Found in 2 comments on Hacker News
I wonder if this sort of approach actually interferes with children learning one of the most important lessons there is about science - it changes. What sets scientific inquiry apart from many other approaches is the willingness to identify, admit to, and resolve errors/omissions in the face of superior evidence.

Granted, if I wanted to learn about the moon, or rockets specifically I'd want the most up to date text I could find, but if that was all I read I'd end up learning less about science itself.

Of course, if the book is simply a chronology of events there's merit in expanding its range.

I don't know if the target audience being children makes this a non-issue, or an even bigger issue?

(And yes, I'm aware of and obsessed with this book - http://www.amazon.com/Structure-Scientific-Revolutions-Thoma... :-) )

epi0Bauqu · 2007-08-08 · Original thread
This reminds me of "The Structure of Scientific Revolutions" by Thomas S. Kuhn (http://www.amazon.com/Structure-Scientific-Revolutions-Thoma...). Kuhn dissects the idea of the "paradigm shift" in scientific thinking in the context of classical physics. It is basically argued that it takes people who aren't indoctrinated with the "old thinking" to come up with the "new thinking."

In physics, this usually turns out to be people younger than 26, often through seminal PhD theses. But not always. Sometimes people dabble in secondary fields at older ages and come up with significant breakthroughs, like Linus Pauling (http://en.wikipedia.org/wiki/Linus_Pauling).

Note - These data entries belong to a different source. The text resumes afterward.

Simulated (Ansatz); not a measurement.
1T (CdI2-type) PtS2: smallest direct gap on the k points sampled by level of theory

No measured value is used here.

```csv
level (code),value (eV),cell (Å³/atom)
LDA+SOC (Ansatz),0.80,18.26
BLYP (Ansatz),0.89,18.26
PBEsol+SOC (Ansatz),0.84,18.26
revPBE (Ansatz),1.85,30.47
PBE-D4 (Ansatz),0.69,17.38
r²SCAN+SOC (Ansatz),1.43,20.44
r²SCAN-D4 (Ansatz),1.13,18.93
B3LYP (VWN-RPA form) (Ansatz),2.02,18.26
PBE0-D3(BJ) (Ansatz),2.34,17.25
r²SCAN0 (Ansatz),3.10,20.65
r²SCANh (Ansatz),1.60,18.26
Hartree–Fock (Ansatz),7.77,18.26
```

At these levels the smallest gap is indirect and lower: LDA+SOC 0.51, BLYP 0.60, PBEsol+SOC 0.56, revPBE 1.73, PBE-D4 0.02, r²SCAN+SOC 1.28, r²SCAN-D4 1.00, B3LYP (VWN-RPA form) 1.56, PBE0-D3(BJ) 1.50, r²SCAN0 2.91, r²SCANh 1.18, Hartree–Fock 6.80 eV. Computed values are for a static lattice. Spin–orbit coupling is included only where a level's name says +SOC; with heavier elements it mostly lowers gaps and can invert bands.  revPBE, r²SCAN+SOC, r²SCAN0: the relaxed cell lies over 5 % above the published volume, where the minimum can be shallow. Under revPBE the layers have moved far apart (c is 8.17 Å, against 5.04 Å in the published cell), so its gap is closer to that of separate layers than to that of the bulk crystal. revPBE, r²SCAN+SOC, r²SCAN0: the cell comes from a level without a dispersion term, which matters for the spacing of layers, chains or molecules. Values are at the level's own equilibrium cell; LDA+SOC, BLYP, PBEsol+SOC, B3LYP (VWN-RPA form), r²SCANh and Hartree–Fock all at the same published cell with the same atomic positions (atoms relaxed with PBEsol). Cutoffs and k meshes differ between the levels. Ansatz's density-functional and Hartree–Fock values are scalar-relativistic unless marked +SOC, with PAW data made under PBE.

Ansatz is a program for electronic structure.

I'm not sure what I think about this regarding entrepreneurship. It seems that very successful entrepreneurs are not always coming up with revolutionary thinking, but instead executing well and paying attention to small details that make things work where they haven't before. As such, the age indoctrination barrier may not be as present as it is in physics. But of course there are the risk and drive barriers--people get settled and less willing to take risks and go through the arduous process of starting something new later in life.